Ok, pinning everything would remove some unnecessary rows that separate the different streams, but still, we have around 27 streams, in 1, 2 or 3 GPU’s (depending on configuration).
The code is very large, there are many developers, and I need to make sure no thread is switching contexts among many other things, which is easier if I have a compact view of kernel execution and memory transfers, for all GPU’s.
The “CUDA Kernel running” and “Memory operation in progress” would be the lines I would like to see, if only I could differentiate individual kernels and transfers, without having to look on the individual streams.

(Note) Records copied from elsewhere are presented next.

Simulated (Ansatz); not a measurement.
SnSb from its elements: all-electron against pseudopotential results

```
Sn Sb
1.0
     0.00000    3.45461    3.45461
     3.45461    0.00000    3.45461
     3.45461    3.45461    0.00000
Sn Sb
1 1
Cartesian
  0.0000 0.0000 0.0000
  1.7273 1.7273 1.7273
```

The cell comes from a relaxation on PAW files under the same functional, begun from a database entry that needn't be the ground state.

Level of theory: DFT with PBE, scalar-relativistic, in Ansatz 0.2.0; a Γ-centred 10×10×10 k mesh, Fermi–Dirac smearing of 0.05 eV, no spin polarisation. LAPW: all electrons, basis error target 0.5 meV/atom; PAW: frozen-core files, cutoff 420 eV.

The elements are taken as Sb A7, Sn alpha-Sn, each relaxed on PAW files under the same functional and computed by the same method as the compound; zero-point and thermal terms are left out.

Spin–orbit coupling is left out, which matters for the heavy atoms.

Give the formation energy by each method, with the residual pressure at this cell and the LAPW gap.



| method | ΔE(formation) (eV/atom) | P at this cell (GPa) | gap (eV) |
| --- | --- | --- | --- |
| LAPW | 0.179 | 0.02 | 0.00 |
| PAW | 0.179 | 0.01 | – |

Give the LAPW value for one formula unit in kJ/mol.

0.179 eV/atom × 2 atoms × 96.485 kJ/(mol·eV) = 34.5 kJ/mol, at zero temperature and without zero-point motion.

Let me include an screenshot of a tiny and ugly example (with a few bad practices like DeviceSyncrhonize):
[url]
https://ibb.co/LnFtzNC[/url]
In here, you can see that I didn’t uncollapse the streams section. For a first review, I don’t need to. Mainly because I can see all kernels executions in the row “Compute”, and I can even see how they overlap their endings and begginings, because they where enqueued in different streams. So we don’t have between kernels waiting time.
I also can see, that the first three memory transfers, in the row “Memory” are HtoD because they are green, and they overlap with a large kernel execution, that is using data different from the one being transferred now, and enqueued in a different stream.
Finally, I can see that the execution ends with three transfers DtoD (in clear blue), that do overlap slightly among themselves and with the last kenel.
If there where DtoH transfers, they would appear on the Memory row in purple, and they can overlap with HtoD transfers, DtoD transfers, and kernels.
With this, in a very fast overview, I can see bad behaviors, and start looking for the guilty code.